Almost all Ghana’s cocoa production is destined for export, making cocoa the country’s second most important export commodity after gold.

When Ghana’s cocoa market was liberalised in the early 1990s, a group of visionary farmers spotted an opportunity. They decided to get organised, set up a company and sell their own cocoa to the Cocoa Marketing Company (CMC), the state-owned company that would continue to be the single exporter of Ghanaian cocoa.

With the support of trade development company Twin Trading, these farmers pooled their resources and set up a farmers’ co-op that would trade its own cocoa and manage the selling process rather than relying on government cocoa agents. They called the co-operative Kuapa Kokoo, which means ‘good cocoa growers’.

‘Those who impact positively on the lives of others shall forever live in the memory of the heart.’

MR BUAH
Former president of the Kuapa Kokoo Farmers’ Union

PA PA PAA

Ghana – the world’s second largest cocoa producer after Côte d’Ivoire – is famed for the high quality of its cocoa beans. Kuapa Kokoo’s motto is pa pa paa, which means ‘the best of the best’ in the local Twi language.

Kuapa Kokoo weighs, bags and transports the cocoa to market and carries out all the necessary legal paperwork for its members. It doesn’t cheat the farmers by using inaccurate weighing scales, as other buying agents often do, and the savings generated by the co-op’s efficient operations are passed on to its members. Its premium quality cocoa is now sold to chocolate companies around the world and trades at a premium on the global market.

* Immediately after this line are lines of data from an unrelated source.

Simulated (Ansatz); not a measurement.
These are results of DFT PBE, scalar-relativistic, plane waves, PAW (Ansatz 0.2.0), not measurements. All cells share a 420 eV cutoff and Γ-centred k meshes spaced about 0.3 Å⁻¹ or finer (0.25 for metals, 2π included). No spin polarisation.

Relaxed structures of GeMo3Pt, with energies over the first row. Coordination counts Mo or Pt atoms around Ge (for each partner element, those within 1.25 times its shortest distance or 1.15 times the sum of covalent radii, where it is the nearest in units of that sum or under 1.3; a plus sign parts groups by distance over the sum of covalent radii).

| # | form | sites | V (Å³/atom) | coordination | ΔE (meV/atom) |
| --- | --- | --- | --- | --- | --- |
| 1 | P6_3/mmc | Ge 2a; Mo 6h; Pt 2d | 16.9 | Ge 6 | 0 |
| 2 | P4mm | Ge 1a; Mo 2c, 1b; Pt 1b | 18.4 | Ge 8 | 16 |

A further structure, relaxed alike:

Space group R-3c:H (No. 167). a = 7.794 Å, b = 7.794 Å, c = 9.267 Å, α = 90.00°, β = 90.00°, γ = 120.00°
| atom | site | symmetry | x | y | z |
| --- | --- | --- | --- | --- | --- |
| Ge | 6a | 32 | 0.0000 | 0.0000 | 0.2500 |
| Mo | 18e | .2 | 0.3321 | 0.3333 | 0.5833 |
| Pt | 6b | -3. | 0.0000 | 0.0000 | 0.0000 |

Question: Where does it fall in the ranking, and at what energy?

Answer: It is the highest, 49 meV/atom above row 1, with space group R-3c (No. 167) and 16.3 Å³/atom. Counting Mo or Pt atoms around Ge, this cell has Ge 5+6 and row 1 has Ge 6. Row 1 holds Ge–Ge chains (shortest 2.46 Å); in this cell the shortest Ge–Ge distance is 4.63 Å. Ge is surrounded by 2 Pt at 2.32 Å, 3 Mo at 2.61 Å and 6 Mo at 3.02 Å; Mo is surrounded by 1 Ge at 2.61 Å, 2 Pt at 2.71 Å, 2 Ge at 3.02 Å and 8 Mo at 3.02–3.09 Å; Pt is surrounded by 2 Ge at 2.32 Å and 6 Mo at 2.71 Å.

The benefits Kuapa gains for its members – not to mention the transparent, accountable and democratic way it does business – mean more and more farmers are attracted to the association: it now has over 85,000 members organised in thousands of societies.

All these farmers are empowered to gain a dignified livelihood, increase women’s participation in Kuapa’s activities and develop the environmentally friendly cultivation cocoa.

A FARMER-OWNED BAR

During their 1997 annual general meeting, the cocoa farmers, who were already receiving a Fairtrade price from some international customers, voted to invest in a chocolate bar of their own. Rather than aiming for the niche market where most Fairtrade products are placed, they decided to produce a mainstream bar to compete with chocolate from other major brands in the UK.

Twin and Kuapa helped to set up The Day Chocolate Company in 1998, with the enthusiastic support of The Body Shop, Christian Aid and Comic Relief. The company was named in memory of Richard Day, a key member of the team at Twin that had helped Kuapa Kokoo develop its organisation.

The Department for International Development pulled out all the stops to guarantee Day’s business loan, and NatWest offered sympathetic banking facilities.

Divine Fairtrade milk chocolate, made from Kuapa’s best fairly traded cocoa beans, was launched in October 1998, using a new business model that meant the co-operative of Ghanaian cocoa farmers owned a share of the company that made the chocolate.

This first ever farmer-owned Fairtrade chocolate bar aimed at the mass market was on UK supermarket shelves by Christmas that year.

The Divine bar’s success is underlined by the fact that Day Chocolate changed its name to Divine Chocolate Ltd on 01 January 2007.

The farmers’ ownership stake was a first in Fairtrade chocolate; it means Kuapa Kokoo has a meaningful input into decisions about how Divine is produced and sold. Two representatives from Kuapa Kokoo are directors on the company’s board and a quarter of the board meetings are held in Ghana.

In 2006 The Body Shop decided to donate its shares in the company to Kuapa Kokoo members and in 2015 Divine merged its UK and USA businesses. As a result, the farmers’ co-operative is now the largest shareholder in a much bigger company, with a 44% stake in a profitable business with a £12m turnover.

TOUGH COMPETITION

In a ferociously competitive chocolate market worth almost £4bn in the UK alone, being the new bar on the block can be a daunting prospect. There are hundreds of chocolate brands available in the UK, and the biggest companies spend up to 10% of their profit margins – tens of millions of pounds – in their fight to retain their brands’ positions in the Chocolate Top Ten.

But these challenges bring potential for huge success.The UK has one of the highest per capita levels of chocolate consumption in the world; capturing even a small portion of this market would allow Divine to deliver real benefits to cocoa farmers.

In the summer of 2007, having paid off original debts and loans, Divine Chocolate’s chairman took great pride in handing over the first dividend cheque to the co-operative.

‘A LOVELY IDEA’

During an interviewed in early 1993, a commercial affairs representative of the Government of Ghana said the goal to create a new chain between farmers and the export market was ‘Just a lovely idea. But it cannot be done.’

Today Kuapa Kokoo proudly produces up to 5% of Ghana’s cocoa – which can be up to 640,000 sacks of cocoa a year. The farmers have grown the co-op’s membership and worked on internal systems to better manage and track it.

The Fairtrade premium has been invested in farming communities and farming skills, and improving standards of living by addressing water, health, education and sanitation issues.

Kuapa Kokoo has also taken a lead on addressing child labour, and is piloting a number of environmental initiatives aimed at improving productivity and adapting to climate change.

The co-operative’s incredible success is the result of a farmer-led response to liberalisation. It goes to show that great – and unexpected – things can be achieved when old systems are given a good shake up.